By the by, those chosen fish were handfed to a perfect plumpness. Secret foodstuffs were used for that first-class fattening. One of the company’s owner said, “Those fish are fed better than me.”
Anyway, 30 divers, scientists and aquaculture technicians work in unison to tenderly entrap the tuna for harnessing to the choppers. Then it gets weirder. The premier tuna, which have never even had to dive out of the water after a fleeing forage fish, are pulled into the heavens and whisked through the air to the breeding tank, where a load of lovers-to-be await.
Despite no visuals with this story, I can picture the looks of sheer unbridled terror on the faces of the transported tuna as they dangle hundreds of feet in the air, moving at over 75 mph, surely convinced that they’ve been taken in the talons of a monstrous ravenous raptor. It’s right about then that the belief that fish are voiceless is dispelled, via a chain of tuna screams – intermingled with obscenities seldom heard outside a hockey rink.
Now, ponder a statement by the chairman of Clean Seas, Hagen Stehr, who reports that stressed fish will not breed successfully.
You don’t say.
I know it’s not a good practice to attribute human traits to wild animals but I can take an educated stab at how these fast-flown tuna might feel about diving into lovemaking after having just seen their here-to-fore pampered lives passing before their eyes
'Tuna are exceptionally difficult creatures to keep calm, the smallest aggravation and the tuna can become quite unruly,' said Stehr. 'It's like a human being, if you're stressed, it might be difficult to make love.”
You don’t say, again. Something grabs me from my home, drags me through water at 75 mph then dumps me in a strange place with huge plump women swarming around me and, go figure, I’m not instantly into throwing out my finest, “Hey, doll. I’m new around here. Any hot spots?”
Anyway, each of those pen-raised tuna is pushing six-figures in value and fill the Asian culinary bill like natural born bluefin. So, I should really be throwing some praises toward this worthy effort to reduce fishing pressure on fast-vanishing tuna stocks.
Of course, I’m anxiously awaiting PETA’s reaction to all this tuna tampering. From what I hear, the Aussies aren’t quite as tolerant of animal rights radicals as we are. It might be interesting if shortly after the PETA-ites reach the Land Down Under that the penned tuna all suddenly gain a few pounds.
UPCOMING DRONE REPORTS: Within 10 years, drones may be available to the public at large. Those are the breadbox-sized unmanned aircraft that are remotely controlled and can go wherever in the hell you guide them, keeping tabs on their progress via an onboard camera you monitor through your home computer.
I’m in there, dude.
Seriously. I’ll simply launch one of those puppies and remotely fly it along the beachfront, hovering over assorted surfcasters to monitor exactly what they’re catching.

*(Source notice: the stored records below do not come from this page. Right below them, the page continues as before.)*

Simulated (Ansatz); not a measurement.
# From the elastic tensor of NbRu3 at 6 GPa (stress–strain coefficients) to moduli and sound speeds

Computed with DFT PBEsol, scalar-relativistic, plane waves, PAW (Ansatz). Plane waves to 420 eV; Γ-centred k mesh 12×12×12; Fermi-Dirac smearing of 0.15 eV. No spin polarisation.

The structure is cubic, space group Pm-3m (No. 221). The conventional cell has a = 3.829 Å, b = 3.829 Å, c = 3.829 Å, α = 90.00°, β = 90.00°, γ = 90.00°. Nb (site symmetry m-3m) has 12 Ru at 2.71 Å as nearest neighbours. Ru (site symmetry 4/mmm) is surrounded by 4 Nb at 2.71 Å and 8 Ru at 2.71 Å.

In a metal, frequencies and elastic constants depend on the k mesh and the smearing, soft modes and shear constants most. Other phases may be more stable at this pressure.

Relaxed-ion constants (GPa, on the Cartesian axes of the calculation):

“You hear some kinda funny buzz, Frankie?”
“No more than usual, Ed.”
“Wait a minute. I think it’s comin’ from that weird lookin’ seagull that’s kinda just hoverin’ up there.”
Oh, did I mention I was going to design my drone to look like a cross between a herring gull, a turkey buzzard and astrophysicist?
Anyway, once I fully reconnoiter the surfcasting scene, I’ll bank that baby out to sea and zip from one angler flotilla to the next, hovering long enough to see what’s hooking hottest and heaviest.
Finally, in the name of fishing science, I’ll swing on down to that secret nudist beach to see what’s hot thereabouts.
“Cynthia, that ugly bird up there is making me nervous.”
“Oh, your being ridiculous, Pam. Just ignore it and it’ll go away.”
Oh yeah? As my drone overheats and goes down in ball of flames.
GPS DEATH MYTH: Before we dive into a load of heavily angling-angled stuff, i.e. the real reason behind a column called “The Fish Story,” I have to do my part to squelch a ravenously ridiculous quasi-news story cascading through the World Wide Web at the speed of, well, the World Wide Web. It stems from a UK story. The lead of the story reads:
“ It has become one of the staples of modern, hi-tech life: using satellite navigation tools built into your car or mobile phone to find your way from A to B. But experts have warned that the system may be close to breakdown.
“US government officials are concerned that the quality of the Global Positioning System (GPS) could begin to deteriorate as early as next year, resulting in regular blackouts and failures – or even dishing out inaccurate directions to millions of people worldwide….
“The satellites are overseen by the US Air Force, which has maintained the GPS network since the early 1990s. According to a study by the US government accountability office (GAO), mismanagement and a lack of investment means that some of the crucial GPS satellites could begin to fail as early as next year….”
Let me be among the first to say this is total buncha crapola. The fact it arrives from Europe, which is about to market its own GPS system, makes me smell a marketing rat, even though our very own General Accounting Office is helping along that foreign advertising cause.
First, this is not to say such a deterioration of the GPS network wouldn’t be catastrophic, it’s just not going to happen. Hell, the entire U.S. military is now inextricably interwoven into GPS. Those cruise missiles used to zero in on the smallest of targets rely on multichannel GPS receivers to offload munitions on a dime. U.S. Rescue and Response forces totally rely on GPS signals to home in on downed soldiers. Even unmanned drone aircraft, the future of warfare, are fed by GPS signals.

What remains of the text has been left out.